The Workplace Cash Grab

For some odd reason, my co-workers always find a way to finagle me out of money. Yesterday was Boss’ Day. The team I’m on works parallel with another team and each team has its own team leader.

“Here they go again.” I mutter under my breath when I get the email, which shows up in the middle of our pay period. The folks on the other team want to collect money to get gifts for the two team leaders. They’ve even made a list of the possible Detroit Tigers ties they want to get for the male team leader, i.e. their team leader. Oh and they’ll get something nice for our female team leader too, treating her almost like a second thought. I know the game they’re playing. The gift they want to get him is expensive, so they think they’ll involve our team to get more money.

Now I don’t have a problem with the team leaders, I like them both and they’re good people. I don’t understand why they feel the need to collect money when passing an appreciation card around will do.  My coworkers ask for money more than PBS.

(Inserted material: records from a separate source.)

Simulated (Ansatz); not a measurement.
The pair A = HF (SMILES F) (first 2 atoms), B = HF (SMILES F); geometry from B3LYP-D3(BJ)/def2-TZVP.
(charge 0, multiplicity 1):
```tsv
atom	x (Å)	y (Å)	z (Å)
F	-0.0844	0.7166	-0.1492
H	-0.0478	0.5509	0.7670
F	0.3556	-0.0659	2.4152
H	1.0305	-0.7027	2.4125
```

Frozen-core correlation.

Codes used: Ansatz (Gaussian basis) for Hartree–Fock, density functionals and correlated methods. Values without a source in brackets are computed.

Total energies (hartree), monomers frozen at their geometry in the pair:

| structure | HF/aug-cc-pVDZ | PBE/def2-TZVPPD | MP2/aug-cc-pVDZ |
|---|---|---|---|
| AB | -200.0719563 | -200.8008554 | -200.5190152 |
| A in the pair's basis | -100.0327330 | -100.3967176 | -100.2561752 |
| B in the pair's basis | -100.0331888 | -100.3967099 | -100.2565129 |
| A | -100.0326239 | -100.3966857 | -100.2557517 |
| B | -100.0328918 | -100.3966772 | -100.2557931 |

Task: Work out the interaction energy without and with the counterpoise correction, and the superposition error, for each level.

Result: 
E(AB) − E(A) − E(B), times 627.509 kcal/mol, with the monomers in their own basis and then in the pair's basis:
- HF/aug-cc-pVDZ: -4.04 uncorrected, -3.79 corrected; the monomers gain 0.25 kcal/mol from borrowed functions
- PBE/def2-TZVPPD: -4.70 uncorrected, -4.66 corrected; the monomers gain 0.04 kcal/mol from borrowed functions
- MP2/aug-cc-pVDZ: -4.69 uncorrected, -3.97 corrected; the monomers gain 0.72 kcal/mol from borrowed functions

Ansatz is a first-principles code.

A month ago, we had finally had our pot luck, which had been delayed probably about five times. Now me, I go to work to work. If I want to bring a snack or something to munch on, I do that. I work a 12 p.m. to 9 p.m. shift, so I don’t like eating anything heavy, otherwise I’ll be sleepy and miserable for the rest of the evening. I’m also funny about pot lucks. Unless you let me come over and inspect and clean your kitchen, I more than likely don’t want to eat your food. I’ve seen too many of my co-workers walk out of the bathroom without washing their hands and how do I know if you don’t have animals at home that walk all over your kitchen counters? Call me a kitchen snob or anti social, but it’s just me. Anyway, I was able to get away with not participating in the pot luck and I thought I’d have a reprieve before I was hassled for money again.

Over the past year several members of my team have lost loved ones, including Von’s father and my grandmother. Our team has the routine of passing the sympathy card around and giving it to the bereaved when they return to work. Now the other team had a member who experienced a death in the family and they wanted to go all out collecting money for flowers and giving the remainder of the funds to their teammate. The members of the other team participated, but most of our team refused. No one collected money for us, so why should we give her money? Not trying to be funny, but the truth is the truth.

Earlier in the week, I got stopped by a couple people on my own team who want to have a Stuff Your Face At Work Day in the next couple weeks. These are the hungriest people I’ve ever met. We just had a pot luck only a few weeks ago. The only difference is that this event will only include our team. Why are we planning yet another meal at work? I don’t come to work to hunt up food and I’m not really interested. I use a stall tactic and say I’ll think about it and I quickly disposed of the emails pertaining to the event. Today I discovered the Stuff Your Face At Work Day falls on my off day, so they can eat all they want and I don’t have to spend a dime. Though I know that the holidays are approaching and they’ll be trying to set up yet another Stuff Your Face Day before the end of the year.

Getting back to Boss’ Day; I ignored the emails concerning the gifts hoping they’ll leave me in peace. Unfortunately they sent one of their bounty hunters out to gather more funds. I know how the game goes; I refused to participate in the pot luck, so she asks me face to face to pour on the pressure. They might as well have sent two mafia wise guys to pay me a visit because it’s the same effect. It’s one of those situations where if you refuse to cooperate, you’ll have that stigma of being antisocial or uppity, not that I care what they think anyway, but I gotta work with these people everyday. Submitting to peer pressure, I say yes, but I won’t have the money til payday.

Now before the money was collected, we got emails with all the details. Today when I come in, there are no mentions of the gifts, or what was even bought for the Team Leaders. Now I’m pissed. You take my money but you can’t send a simple email telling me what I actually paid for? They got what they wanted from me so they don’t need me any more.

Let me set the record straight; in no way am I cheap, I in fact have very expensive tastes. But it’s my money and I like spending it on what I want to spend it on. I don’t like feeling pressured that I have to spend my money on some stupid event at work, just to avoid being ostracized or fitted with the label of ‘doesn’t work well with others’. Yeah, I don’t care what they think about me, but I want to get along with the people I work with. Like everybody else, I’ve got bills and other stuff I’d rather spend my money on. I know one thing: whatever they cook up for the holiday season, if I have to pay for it, they can count me out.